South Carolina will count on perimeter scoring from senior Josh Gonner, a streaky 3-point shooter who averaged 11.8 points last season. Junior college transfer Roderick Trice brings a solid reputation as a defensive stopper, but he is also a capable outside shooter.
Junior Tarence Kinsey showed flashes of being a perimeter scoring threat, but he must improve his consistency after averaging 4.6 points against SEC competition.
Freshmen Dwayne Day, another 6-7 swing player, and Stephen McDowell give South Carolina more athleticism off the bench.
FINAL ANALYSISOdom plans to use high-pressure defense with full-court and half-court traps to take advantage of his team's athleticism and convert turnovers into easy baskets. South Carolina will need those easy baskets unless Gonner and Trice emerge as consistent 3-point threats.
Without a dominant interior scorer, any success the Gamecocks have this season will be determined by how they play defense and how they take care of the ball on offense.

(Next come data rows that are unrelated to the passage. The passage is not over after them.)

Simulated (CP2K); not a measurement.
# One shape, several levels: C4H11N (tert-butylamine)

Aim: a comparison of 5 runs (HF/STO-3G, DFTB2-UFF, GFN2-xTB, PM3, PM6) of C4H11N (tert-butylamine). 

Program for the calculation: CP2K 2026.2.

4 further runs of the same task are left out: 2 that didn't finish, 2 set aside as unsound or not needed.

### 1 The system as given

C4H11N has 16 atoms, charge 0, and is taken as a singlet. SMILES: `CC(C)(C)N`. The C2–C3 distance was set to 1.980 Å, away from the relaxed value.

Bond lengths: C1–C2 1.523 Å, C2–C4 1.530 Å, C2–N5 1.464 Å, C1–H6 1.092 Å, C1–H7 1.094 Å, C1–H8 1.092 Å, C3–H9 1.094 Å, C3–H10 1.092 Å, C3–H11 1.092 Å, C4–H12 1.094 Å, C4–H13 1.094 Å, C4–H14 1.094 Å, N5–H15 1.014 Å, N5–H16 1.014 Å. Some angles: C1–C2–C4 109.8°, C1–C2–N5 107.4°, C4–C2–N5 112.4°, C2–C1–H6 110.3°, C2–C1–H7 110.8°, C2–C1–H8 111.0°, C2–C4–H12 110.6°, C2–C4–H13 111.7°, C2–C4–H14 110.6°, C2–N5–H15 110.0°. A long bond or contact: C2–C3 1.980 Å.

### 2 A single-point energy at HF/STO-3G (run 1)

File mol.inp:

Don't expect another 13-1 start. Odom has beefed up the schedule this season with road games at Kansas and Pittsburgh, plus a November game with Temple in Columbia.
South Carolina, a No. 10 seed in the NCAA tournament last season, should once again be a bubble team. Few teams in the SEC can match the Gamecocks' athleticism and defensive prowess, but Gonner and Powell need to emerge as consistent offensive threats for USC to break into the upper echelon of the brutal SEC East.